On Thu, Dec 11, 2014 at 10:07 PM, Heikki Linnakangas <
[email protected]> wrote:
> * I don't like filling the priorities-array in
> SyncRepGetSynchronousStandby(). It might be convenient for the one caller
> that needs it, but it seems pretty ad hoc.
>
> In fact, I don't really see the point of having the array at all. You
> could just print the priority in the main loop in
> pg_stat_get_wal_senders(). Yeah, nominally you need to hold SyncRepLock
> while reading the priority, but it seems over-zealous to be so strict about
> that in pg_stat_wal_senders(), since it's just an informational view, and
> priority changes so rarely that it's highly unlikely to hit a race
> condition there. Also note that when you change the list of synchronous
> standbys in the config file, and SIGHUP, the walsender processes will
> update their priorities in random order. So the idea that you get a
> consistent snapshot of the priorities is a bit bogus anyway. Also note that
> between filling the priorities array and the main loop in
> pg_stat_get_wal_senders(), a new WAL sender might connect and set a slot's
> pid. With the current coding, you'll print an uninitialized value from the
> array if that happens. So the only thing that holding the SyncRepLock
> really protects from is a "torn" read of the value, if reading an int is
> not atomic. We could use the spinlock to protect from that if we care.
>
That's fair, and it simplifies the whole process as well as the API able to
fetch the synchronous WAL sender.
> * Would be nicer to return a pointer, than index into the wal senders
> array. That's what the caller really wants.
>
> I propose the attached (I admit I haven't tested it).
>
Actually if you do it this way I think that it would be worth adding the
small optimization Fujii-san mentioned upthread: if priority is equal to 1,
we leave the loop earlier and return immediately the pointer. All those
things gathered give the patch attached, that I actually tested FWIW with
multiple standbys and multiple entries in s_s_names.
Regards,
--
Michael
diff --git a/src/backend/replication/syncrep.c b/src/backend/replication/syncrep.c
index aa54bfb..34530a0 100644
--- a/src/backend/replication/syncrep.c
+++ b/src/backend/replication/syncrep.c
@@ -5,7 +5,7 @@
* Synchronous replication is new as of PostgreSQL 9.1.
*
* If requested, transaction commits wait until their commit LSN is
- * acknowledged by the sync standby.
+ * acknowledged by the synchronous standby.
*
* This module contains the code for waiting and release of backends.

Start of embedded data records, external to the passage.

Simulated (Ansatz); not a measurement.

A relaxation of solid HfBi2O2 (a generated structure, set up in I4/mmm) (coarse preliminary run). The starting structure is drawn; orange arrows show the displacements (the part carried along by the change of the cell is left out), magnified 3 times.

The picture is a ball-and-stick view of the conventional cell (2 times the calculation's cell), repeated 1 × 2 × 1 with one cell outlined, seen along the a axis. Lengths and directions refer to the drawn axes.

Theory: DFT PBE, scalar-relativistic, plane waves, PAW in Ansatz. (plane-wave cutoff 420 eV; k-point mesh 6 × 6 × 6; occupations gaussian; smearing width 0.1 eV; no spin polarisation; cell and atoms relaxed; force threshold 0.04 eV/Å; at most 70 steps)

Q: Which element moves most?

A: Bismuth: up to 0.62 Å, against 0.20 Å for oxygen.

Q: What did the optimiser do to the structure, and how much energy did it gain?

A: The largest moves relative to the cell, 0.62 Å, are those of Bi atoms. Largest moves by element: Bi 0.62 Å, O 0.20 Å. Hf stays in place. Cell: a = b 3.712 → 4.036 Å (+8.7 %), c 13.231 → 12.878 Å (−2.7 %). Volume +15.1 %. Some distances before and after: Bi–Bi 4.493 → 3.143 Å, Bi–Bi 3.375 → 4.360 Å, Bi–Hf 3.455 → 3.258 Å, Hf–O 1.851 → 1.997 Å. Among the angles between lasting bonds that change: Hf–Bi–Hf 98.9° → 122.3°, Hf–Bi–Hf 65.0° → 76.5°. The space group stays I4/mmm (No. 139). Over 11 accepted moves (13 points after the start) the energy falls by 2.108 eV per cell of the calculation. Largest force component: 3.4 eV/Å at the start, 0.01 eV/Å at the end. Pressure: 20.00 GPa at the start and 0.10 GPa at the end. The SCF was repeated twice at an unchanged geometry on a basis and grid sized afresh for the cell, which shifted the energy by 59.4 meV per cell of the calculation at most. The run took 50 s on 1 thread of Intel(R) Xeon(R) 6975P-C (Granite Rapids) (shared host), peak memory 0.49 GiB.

* All code in this module executes on the primary. The core streaming
@@ -358,6 +358,62 @@ SyncRepInitConfig(void)
}
/*
+ * Find the WAL sender servicing the synchronous standby with the lowest
+ * priority value, or NULL if no synchronous standby is connected. If there
+ * are multiple nodes with the same lowest priority value, the first node
+ * found is selected. The caller must hold SyncRepLock.
+ */
+WalSnd *
+SyncRepGetSynchronousStandby(void)
+{
+ WalSnd *result = NULL;
+ int result_priority = 0;
+ int i;
+
+ /* Scan WAL senders and find synchronous node if any */
+ for (i = 0; i < max_wal_senders; i++)
+ {
+ /* Use volatile pointer to prevent code rearrangement */
+ volatile WalSnd *walsnd = &WalSndCtl->walsnds[i];
+ int this_priority;
+
+ /* Must be active */
+ if (walsnd->pid == 0)
+ continue;
+
+ /* Must be streaming */
+ if (walsnd->state != WALSNDSTATE_STREAMING)
+ continue;
+
+ /* Must be synchronous */
+ this_priority = walsnd->sync_standby_priority;
+ if (this_priority == 0)
+ continue;
+
+ /* Must have a lower priority value than any previous ones */
+ if (result != NULL && result_priority <= this_priority)
+ continue;
+
+ /* Must have a valid flush position */
+ if (XLogRecPtrIsInvalid(walsnd->flush))
+ continue;
+
+ result = (WalSnd *) walsnd;
+ result_priority = this_priority;
+
+ /*
+ * If priority is equal to 1, we are sure that there are no other
+ * WAL senders that could be synchronous with a lower prioroty,
+ * hence leave immediately with this one.
+ */
+ if (this_priority == 1)
+ return result;
+ }
+
+ return result;
+}
+
+/*
* Update the LSNs on each queue based upon our latest state. This
* implements a simple policy of first-valid-standby-releases-waiter.
*
@@ -368,11 +424,9 @@ void
SyncRepReleaseWaiters(void)
{
volatile WalSndCtlData *walsndctl = WalSndCtl;
- volatile WalSnd *syncWalSnd = NULL;
+ WalSnd *syncWalSnd;
int numwrite = 0;
int numflush = 0;
- int priority = 0;
- int i;
/*
* If this WALSender is serving a standby that is not on the list of
@@ -388,32 +442,13 @@ SyncRepReleaseWaiters(void)
/*
* We're a potential sync standby. Release waiters if we are the highest
* priority standby. If there are multiple standbys with same priorities
- * then we use the first mentioned standby. If you change this, also
- * change pg_stat_get_wal_senders().
+ * then we use the first mentioned standbys.
*/
LWLockAcquire(SyncRepLock, LW_EXCLUSIVE);
+ syncWalSnd = SyncRepGetSynchronousStandby();
- for (i = 0; i < max_wal_senders; i++)
- {
- /* use volatile pointer to prevent code rearrangement */
- volatile WalSnd *walsnd = &walsndctl->walsnds[i];
-
- if (walsnd->pid != 0 &&
- walsnd->state == WALSNDSTATE_STREAMING &&
- walsnd->sync_standby_priority > 0 &&
- (priority == 0 ||
- priority > walsnd->sync_standby_priority) &&
- !XLogRecPtrIsInvalid(walsnd->flush))
- {
- priority = walsnd->sync_standby_priority;
- syncWalSnd = walsnd;
- }
- }
-
- /*
- * We should have found ourselves at least.
- */
- Assert(syncWalSnd);
+ /* We should have found ourselves at least */
+ Assert(syncWalSnd != NULL);
/*
* If we aren't managing the highest priority standby then just leave.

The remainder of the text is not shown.